The Commonwealth Institute of Black Studies’ mission is to answer some of the most urgent questions of today through Black studies.
Anastasia Curwood was a founder of the Commonwealth Institute of Black Studies (CIBS) and has been with the institute since its inception in the summer of 2020. She became the organization’s first official director and has held that position since.
CIBS conducts research while also serving as an incubator and showcase for that research. Both things only happen because of its scholars.
“We have a world-class faculty,” Curwood said.
CIBS also collaborates with the community, doing as much outreach as possible. “We connect [our work] to the community,” Curwood said.
DaMaris B. Hill, a scholar and professor at the University of Kentucky, coined the term “glocal” to describe this type of outreach, which combines global and local elements.
The CIBS vision is built on five research pillars: slavery and inequality, particularly in central Kentucky; race and sports; Black futures, including the digital realm, imagination and speculative fiction; and gender and sexuality. They seek to understand what Blackness is around the globe, from Appalachia to Zimbabwe.
When Curwood and her fellow founders created the institute, they decided that all African-American and Africana Studies scholars would automatically become members of CIBS.
“Every scholar we have has a national reputation,” Curwood said. Since its creation, CIBS has grown its faculty by conducting national searches.
“One thing that’s different about the University of Kentucky from smaller institutions is that we are a research priority university,” Curwood said. “We have one of the very highest standards for how we get our research done.”
As a result of that high standard, all the university’s faculty were selected in an international search. Almost all of them are conducting cutting-edge research.
The research conducted by CIBS scholars is mostly published as books and articles. Curwood’s office contains stacks upon stacks of her fellow scholars’ published works, including her own. She recently published a book about Shirley Chisholm, titled "Shirley Chisholm: Champion of Black Feminist Power Politics.”
“Before Kamala Harris, before Obama, before Jesse Jackson, there was Shirley Chisholm,” Curwood said. “They all stand on her shoulders.” Shirley Chisholm was the first Black woman to run for president for the Democratic Party in 1972. Having never heard of Chisholm before, I noted that this type of information isn’t often taught to us. “No, it’s taught that Black people don’t run for president,” Curwood said.
Curwood also has copies of several other important works in her collection, including Aria Halliday’s book, “Buy Black: How Black Women Transformed US Pop Culture;” Vanessa Holden’s book “Surviving Southampton: African-American Women and Resistance in Nat Turner’s Community;” and Francis Musoni’s book “Border Jumping and the Control of Migration in Southern Africa.”
“We’re all writing. We’re all doing big projects,” Curwood said.
Currently, CIBS scholars are working on a database that will include all the deeds of Fayette County’s enslaved people. The archive will digitize and transcribe these deeds for easy access in the future.
They are also currently researching and writing biographies about all the Black people who were lynched in Kentucky.

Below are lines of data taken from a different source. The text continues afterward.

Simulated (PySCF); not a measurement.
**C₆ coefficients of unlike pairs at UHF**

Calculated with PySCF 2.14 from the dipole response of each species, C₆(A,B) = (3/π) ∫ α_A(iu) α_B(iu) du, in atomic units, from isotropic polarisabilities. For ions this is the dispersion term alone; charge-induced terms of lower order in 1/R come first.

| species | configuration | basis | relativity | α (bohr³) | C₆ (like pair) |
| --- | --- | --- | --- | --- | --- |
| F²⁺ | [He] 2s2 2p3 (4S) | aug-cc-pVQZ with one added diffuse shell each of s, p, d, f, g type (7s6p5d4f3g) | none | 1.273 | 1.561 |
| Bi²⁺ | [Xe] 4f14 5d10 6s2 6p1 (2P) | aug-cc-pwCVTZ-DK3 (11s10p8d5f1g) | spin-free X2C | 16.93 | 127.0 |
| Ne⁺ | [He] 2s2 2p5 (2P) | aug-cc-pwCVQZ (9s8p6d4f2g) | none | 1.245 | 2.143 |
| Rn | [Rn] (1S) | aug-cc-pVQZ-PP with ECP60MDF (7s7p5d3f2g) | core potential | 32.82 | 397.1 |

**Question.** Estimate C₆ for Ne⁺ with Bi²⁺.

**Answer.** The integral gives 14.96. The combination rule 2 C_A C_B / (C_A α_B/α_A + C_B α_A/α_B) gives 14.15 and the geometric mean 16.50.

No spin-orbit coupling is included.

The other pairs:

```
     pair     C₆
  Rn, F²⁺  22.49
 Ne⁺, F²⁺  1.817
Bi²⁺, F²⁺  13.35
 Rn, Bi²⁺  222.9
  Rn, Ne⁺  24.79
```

“Usually, we know about them from their deaths, but we want to know who they were,” Curwood said.
The primary focus of CIBS, as opposed to every other primary research unit on campus, is on the perspectives and experiences of Black people.
“We start with Black people, and we look from there,” Curwood said. Unlike most research projects, CIBS research never begs the question: Were Black people involved? When you do that, you see different angles of vision and get new insights.
“It’s like we say in our motto: It’s impossible to understand where we’ve been or where we’re going without Black studies,” Curwood said.
Despite their work, Curwood is well aware of CIBS’ obscurity across campus. Although few people are aware of their existence, their impact is interdisciplinary.
Fortunately, one Black student on campus, Kat Kat, learned about CIBS through the STEM program, and he is eager to see more from them. He said he wants to see CIBS explore more of the social anthropology of Blackness.
“I’d like to see more of how our culture influences, how much we actually reach and how much equality we affect,” Kat said.
Curwood herself is dissatisfied with the CIBS’s impact on the community. “We have a lot of work to do,” she said. She hopes to increase their visibility, programming and the number of students they assist in learning and conducting research.